Think again, Skippy. Because now--especially if you have a "winner"--you will have to work harder and be smarter than if you were defending a good faith or meritorious suit. The trick now is to win cheap*. An easy-to-win business suit handled by the most efficient defense counsel on earth can have defense fees and costs well over $100,000, even with minimal or no discovery. You really think that your GC or client rep will be happy the day you tell him or her about your great win on all counts based on your brilliant Rule 12(b)(6) or Rule 56 motion?

Don't bet on it. For the experienced client, the cost of the lawsuit is part of the "victory" analysis. In a down American economy, litigation tends to increase. More suits are filed. And in my view clients and their plaintiff's lawyers file more questionable suits, i.e., ranging from Rule 11 violations and frivolous to iffy and wasteful. Employee and business nuisance cases are a big chunk of those filings.
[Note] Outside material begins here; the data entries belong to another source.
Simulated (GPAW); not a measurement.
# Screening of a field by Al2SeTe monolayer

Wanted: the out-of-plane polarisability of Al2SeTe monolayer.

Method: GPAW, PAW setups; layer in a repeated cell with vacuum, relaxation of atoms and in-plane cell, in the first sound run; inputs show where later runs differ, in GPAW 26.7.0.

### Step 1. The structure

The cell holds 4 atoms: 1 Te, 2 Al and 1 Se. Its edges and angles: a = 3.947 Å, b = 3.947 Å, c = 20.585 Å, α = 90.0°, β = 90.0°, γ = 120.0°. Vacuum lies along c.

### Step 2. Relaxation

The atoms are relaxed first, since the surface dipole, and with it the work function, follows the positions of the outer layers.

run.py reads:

A good arbitration panel or mediator will cut to the quality of the suit and its likelihood of success quicker than even the best American judges, who often feel obligated to give bad and iffy cases a wide berth. And good judges understand the problems of the business community and the utility of arbitration and mediation. Get jurists on your side in your attempt to drive iffy cases into ADR.

*GCs would rather have "no lawsuit" than a great case or defense.

Posted by JD Hull at June 30, 2008 11:59 PM

Comments

For international arbitration, maybe it's about time clients consider hiring offshore outside counsel, especially if the arbitration is documents-only.